After an onslaught of criticism from both ends of the political spectrum, the group announced on Aug. 11 it would pull the ad. But the leading abortion rights group reentered the fray on Friday with a softer-toned ad. It targets some of Roberts’ statements, in which he refers to a “so-called right to privacy” and his belief that Roe vs. Wade, the landmark case that legalized abortion, was “wrongly decided and should be overturned.”

While NARAL is keeping its dukes up, some said the incident nonetheless hurt the credibility of the Washington, D.C.-based abortion rights group.

“It matters how you play the game,” said Darrell West, a political science professor at Brown University. “If you’re seen as exaggerating or pushing the limits of fair play, you suffer the consequences of that.”

Others saw a silver lining in the controversy: more publicity for issues surrounding reproductive rights.

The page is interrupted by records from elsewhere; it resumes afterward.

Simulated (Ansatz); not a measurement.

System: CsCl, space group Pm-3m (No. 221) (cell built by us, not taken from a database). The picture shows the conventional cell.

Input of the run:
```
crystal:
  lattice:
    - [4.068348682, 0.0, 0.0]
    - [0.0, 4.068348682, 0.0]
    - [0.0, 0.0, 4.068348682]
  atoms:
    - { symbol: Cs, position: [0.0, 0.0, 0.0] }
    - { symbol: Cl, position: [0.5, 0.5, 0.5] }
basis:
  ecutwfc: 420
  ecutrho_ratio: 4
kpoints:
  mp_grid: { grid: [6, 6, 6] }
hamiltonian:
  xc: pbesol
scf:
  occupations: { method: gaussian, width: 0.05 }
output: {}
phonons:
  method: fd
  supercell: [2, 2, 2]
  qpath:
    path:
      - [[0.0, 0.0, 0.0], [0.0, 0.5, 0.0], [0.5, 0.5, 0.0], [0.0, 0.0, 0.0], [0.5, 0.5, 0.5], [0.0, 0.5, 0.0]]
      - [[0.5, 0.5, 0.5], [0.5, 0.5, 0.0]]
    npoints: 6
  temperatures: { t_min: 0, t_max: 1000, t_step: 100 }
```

“It’s raised people’s consciousness,” said Linda Basch, president of The National Council for Research on Women in New York. “I like to think it had that kind of positive impact by making people aware of the stakes involved for women and for families in this Supreme Court nomination.”

A NARAL spokesperson did not return calls for comment.

Simmering Fights

Meanwhile, simmering fights have come to a boil. Chiefly the turbulence surrounds reproductive rights, with pro-choice groups warning that Roberts, if on the Supreme Court, will endanger the right to privacy found in the Constitution that laid the groundwork for the legalization of contraception and abortion.

Reproductive rights will figure prominently in the hearings, which are scheduled to begin on Sept. 6, predicted Deborah Rhode, a professor at Stanford Law School. “It’s pretty clear that that is an area where the court is deeply divided,” she said.

Pay equity, workplace discrimination, affirmative action and equal opportunity in sports and education are also coming to the fore.

To make their case, many women’s groups point to a 1981 memo in which they say Roberts disparaged some state initiatives to curb discrimination against employees. At the time, Roberts argued that, in addition to evidence of discrimination, an employee would need to prove that he or she is more qualified than the person hired, said Jocelyn Frye, director of legal and public policy at the National Partnership for Women and Families in Washington, D.C.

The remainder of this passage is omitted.